In which we present a regular round-up of news from the world of Grown-up Travel
What will we learn from the Costa Concordia?
The Independent
Until last weekend, booking a Mediterranean cruise looked like one of the least risky activities any traveller could undertake. In light of the Costa Concordia cruise ship disaster, has that now changed?
On the face of it, this appalling accident reveals that despite a lifeboat full of safety regulations governing the operation of these vast pleasure ships, it apparently only took human error – or human arrogance – to bring about catastrophe. The emerging soap opera surrounding the activities of the Concordia’s disgraced captain Francesco Schettino might arouse a degree of gruesome fascination, but concentrating on one man’s alleged incompetence, or cowardice, should not obscure the need to take new industry-wide steps to avoid any repetition of this tragedy.

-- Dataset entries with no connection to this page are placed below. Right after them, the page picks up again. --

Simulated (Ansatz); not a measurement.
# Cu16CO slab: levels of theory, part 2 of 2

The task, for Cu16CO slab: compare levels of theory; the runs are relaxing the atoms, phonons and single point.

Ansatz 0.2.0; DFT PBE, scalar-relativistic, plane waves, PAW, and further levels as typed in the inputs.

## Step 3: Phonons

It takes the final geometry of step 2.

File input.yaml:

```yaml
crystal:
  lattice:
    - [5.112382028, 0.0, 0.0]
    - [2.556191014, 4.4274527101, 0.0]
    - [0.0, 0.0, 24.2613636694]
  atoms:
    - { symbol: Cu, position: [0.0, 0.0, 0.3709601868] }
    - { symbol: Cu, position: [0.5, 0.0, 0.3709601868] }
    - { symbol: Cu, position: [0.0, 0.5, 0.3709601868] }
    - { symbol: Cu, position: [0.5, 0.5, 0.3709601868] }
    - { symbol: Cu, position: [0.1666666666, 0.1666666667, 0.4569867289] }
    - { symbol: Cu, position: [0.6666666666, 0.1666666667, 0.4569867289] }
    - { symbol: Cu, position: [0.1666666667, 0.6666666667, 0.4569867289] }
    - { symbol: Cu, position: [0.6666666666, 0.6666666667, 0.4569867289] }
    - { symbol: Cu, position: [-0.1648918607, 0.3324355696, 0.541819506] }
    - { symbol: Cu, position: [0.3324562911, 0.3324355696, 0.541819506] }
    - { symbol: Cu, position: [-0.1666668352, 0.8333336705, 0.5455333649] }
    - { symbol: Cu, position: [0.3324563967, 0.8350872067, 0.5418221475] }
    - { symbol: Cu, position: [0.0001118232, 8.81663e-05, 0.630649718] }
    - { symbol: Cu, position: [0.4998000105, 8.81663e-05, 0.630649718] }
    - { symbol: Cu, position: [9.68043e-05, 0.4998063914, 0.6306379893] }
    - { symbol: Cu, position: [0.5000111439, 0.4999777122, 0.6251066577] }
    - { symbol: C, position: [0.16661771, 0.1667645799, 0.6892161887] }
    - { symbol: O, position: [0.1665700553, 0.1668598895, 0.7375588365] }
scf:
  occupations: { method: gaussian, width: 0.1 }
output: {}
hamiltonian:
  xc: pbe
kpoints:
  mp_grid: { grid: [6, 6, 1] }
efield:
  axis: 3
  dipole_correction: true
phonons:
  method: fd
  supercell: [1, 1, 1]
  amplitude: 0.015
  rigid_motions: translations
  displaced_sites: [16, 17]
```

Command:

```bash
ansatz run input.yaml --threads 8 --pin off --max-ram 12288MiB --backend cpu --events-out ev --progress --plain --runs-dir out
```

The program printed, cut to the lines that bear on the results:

Aviation has a long history of awful accidents, and an equally long history of learning from them. Take a look at the UK’s Civil Aviation Authority website (caa.co.uk). The statistics reveal a wealth of research into plane crashes, down to the age and gender of passengers correlated with the seats they were sitting in. The CAA works to ensure that air accidents become less likely and that, when they occur, the chance of survival is increased.
Chinese New Year: the best events from Hong Kong to Beijing
The Guardian
Six ways to crash the Chinese New Year party, from the Hong Kong fireworks at Victoria harbour to the temple fairs in Beijing and Shanghai’s Lantern Festival.
Tonight, in a deafening blitz of pyrotechnics, more than a billion Chinese will ring in the new lunar year – the 4,710th of the Chinese calendar, if you’re counting. But the festivities will run over the next 15 days until the first full moon, with ample opportunities for visitors to get in on the action at New Year (also known as Spring Festival) events across the mainland and Hong Kong. Just don’t forget your lucky red underwear.
Hong Kong Fireworks
In a land where it’s normal for husbands, wives and kids to spend months at a time apart because of work ties, Chinese New Year is a time to congregate, cut loose, and blow things up. Fireworks (and firecrackers) are a sort of mass exhale, a collective banishment of the year’s tribulations. They’re also hugely hazardous – enough to scorch a skyscraper to twisted metal in Beijing in 2009. In Hong Kong, proceedings are rather more orderly, but no less spectacular. Many thousands of revellers lined both sides of Victoria harbour to “ooh” and “ahh” over 23 minutes of fireworks launched against one of the world’s great skylines. To mark the Year of the Dragon, the ICC Building, Hong Kong’s tallest, has a 1,000-foot long golden beastie garlanded around the walls inside its observation deck.
Bond In Motion Event Launch
MI6-hq.com
MI6 reports from the Bond In Motion exhibition event launch held last week at the National Motor Museum in Beaulieu…
The National Motor Museum held their launch event for the new exhibition Bond In Motion, celebrating 50 years of James Bond vehicles on the silver screen, at Beaulieu (Hampshire, England) on Sunday 15th January 2012. MI6 was in attendance alongside other luminaries from the 007 community.
Bond girls Britt Ekland (“The Man With The Golden Gun”), Madeline Smith (“Live And Let Die”, Jenny Hanley (“On Her Majesty’s Secret Service”) and Eunice Gayson (“Dr. No”, “From Russia With Love”) were joined by fellow 007 alumni Colin Salmon (“Tomorrow Never Dies”, “The World Is Not Enough”, “Die Another Day”), Shane Rimmer (“You Only Live Twice”, “The Spy Who Loved Me”), stunt coordinator and second unit director Vic Armstrong and SFX wizard Chris Courbold. Commander Ken Wallis also showcased the famous Little Nellie gyrocopter, which is part of the exhibition.
New Amazon walkway to take tourists to jungle heart
News.com.au
Plans are under way to build a science centre and 9.6km walkway through the rainforest in the heart of the Amazon.
The $10 million site will serve as a meeting point for scientists from the Royal Botanic Gardens and universities, as well as a tourist attraction, UK’s The Sunday Times reported.
It will also provide jobs for local Brazilian tribes who will take an estimated two years to construct the centre and walkway in Roraima, an isolated province in northeast Brazil.
“This will be the first scientific research centre to be built in the jungle proper,” Robert Pasley-Tyler, from the Amazon Charitable Trust, which is backing the scheme, said.
The site will be designed by Marks Barfield Architects, the firm behind the London Eye and the treetops walkway in the UK’s Royal Botanic Gardens.